Could Doctor G—— in chariot ride,
And take each day his wine beside,
If he did not contrive to cook,
Each year, his Tour into a book;
A flippant, flashy, flow’ry style,
A lazy morning to beguile .

Thereafter something happens to Dr Syntax in every canto of the book, almost all either related to his search for scenes that have picturesque qualities or to his complicated relationship with his good lady wife.  When leaving Oxford he dismounts to sketch the city from a nearby hilltop but doesn’t check for livestock in the field so ends up being chased by a bull and forced to take refuge in a tree.  Next he hears of a ruined castle and goes to inspect it and, of course, sketch it. When he reaches it he is disappointed that there no trees or bushes.

 

The palace of the feudal victor
Now serves for nought but for a picture….
…Plenty of water here I see,
But what’s a view without a tree ?
There’s something grand in yonder tower,
But not a shrub to make a bower;
Howe’er I’ll try to take the view,
As well as my best art can do.”

His thoughts come straight from Gilpin’s Three Essays: “We must ever reflect that nature is most defective in composition; and must be a little assisted…I take up a tree here, and plant it there. I pare a knoll, or make an addition to it”. Unfortunately for him Syntax’s attempts to use his “best art” lead to disaster…

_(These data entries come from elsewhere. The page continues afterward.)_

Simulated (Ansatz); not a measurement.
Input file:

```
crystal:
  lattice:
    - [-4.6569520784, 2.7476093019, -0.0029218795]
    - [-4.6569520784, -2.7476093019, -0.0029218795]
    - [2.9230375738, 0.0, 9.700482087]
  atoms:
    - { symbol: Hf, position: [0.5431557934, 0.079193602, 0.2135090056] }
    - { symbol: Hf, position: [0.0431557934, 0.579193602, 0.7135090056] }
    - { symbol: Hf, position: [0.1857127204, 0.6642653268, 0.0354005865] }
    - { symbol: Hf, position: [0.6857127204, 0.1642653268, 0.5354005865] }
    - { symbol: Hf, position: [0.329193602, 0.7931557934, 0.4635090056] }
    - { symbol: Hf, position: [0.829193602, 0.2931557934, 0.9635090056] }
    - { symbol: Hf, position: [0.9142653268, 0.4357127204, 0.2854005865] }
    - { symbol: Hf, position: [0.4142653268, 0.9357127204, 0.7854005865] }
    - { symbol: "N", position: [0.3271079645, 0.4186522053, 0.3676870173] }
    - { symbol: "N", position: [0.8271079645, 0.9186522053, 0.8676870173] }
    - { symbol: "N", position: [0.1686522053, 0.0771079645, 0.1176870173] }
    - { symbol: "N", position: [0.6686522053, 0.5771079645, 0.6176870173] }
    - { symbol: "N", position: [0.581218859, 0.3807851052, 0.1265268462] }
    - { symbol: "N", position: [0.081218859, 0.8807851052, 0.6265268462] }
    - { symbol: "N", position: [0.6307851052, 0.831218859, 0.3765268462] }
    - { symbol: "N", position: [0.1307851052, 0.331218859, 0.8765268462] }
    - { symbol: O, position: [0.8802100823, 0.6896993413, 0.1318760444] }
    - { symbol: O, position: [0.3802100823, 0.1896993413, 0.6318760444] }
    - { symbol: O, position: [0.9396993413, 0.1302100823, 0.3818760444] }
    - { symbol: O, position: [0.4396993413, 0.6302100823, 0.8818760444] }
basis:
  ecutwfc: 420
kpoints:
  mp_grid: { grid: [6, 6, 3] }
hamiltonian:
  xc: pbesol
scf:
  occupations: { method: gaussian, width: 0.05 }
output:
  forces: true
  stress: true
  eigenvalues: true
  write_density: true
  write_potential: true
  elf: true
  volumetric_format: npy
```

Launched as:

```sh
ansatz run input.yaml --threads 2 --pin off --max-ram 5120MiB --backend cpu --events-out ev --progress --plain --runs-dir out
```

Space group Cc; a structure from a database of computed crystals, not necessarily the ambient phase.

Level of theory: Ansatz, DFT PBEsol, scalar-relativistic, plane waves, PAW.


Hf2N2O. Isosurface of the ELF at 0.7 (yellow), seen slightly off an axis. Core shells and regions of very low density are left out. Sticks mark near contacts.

An heap of stones the Doctor found,
Which loosely lay upon the ground,
To form a seat, where he might trace
The antique beauty of the place:
But, while his eye observ’d the line
That was to bound the mark’d design,
The stones gave way, and, sad to tell,
Down from the bank he headlong fell.

The comic nature of these mishaps is clear enough in Rowlandson’s pictures, but its neatly reinforced by Combe’s satirical verse: Once again the traveller in search of the picturesque becomes the centre of attention rather than the picturesque view he was trying to capture.

Later, invited to go hunting  his continued obsession  takes precedence and he replies

“‘Your sport, my Lord, I cannot take
For I must go and hunt a lake ;
And while you chace the flying deer,
I must fly off to Windermere,
Stead of hallooing to a fox,
I must catch echoes from the rocks;
With curious eye and active scent,
I on the picturesque am bent ;
This is my game, I must pursue it,
And make it where I cannot view it,

There are more jokes at his expenses when he is invited to sketch a farmyard and its animals. Here again there is a direct comparison with Gilpin and his rules.  Gilpin is clear, that”as an object of picturesque beauty, we admire more the worn-out cart-horse, the cow, the goat, or the ass; whose harder lines, and rougher coats, exhibit more the graces of the pencil.”  Of course Syntax is pleased because Grizzle is exactly the “worn-out cart-horse” that Gilpin describes, which probably explains why she is prominent in many of Rowlandson’s views.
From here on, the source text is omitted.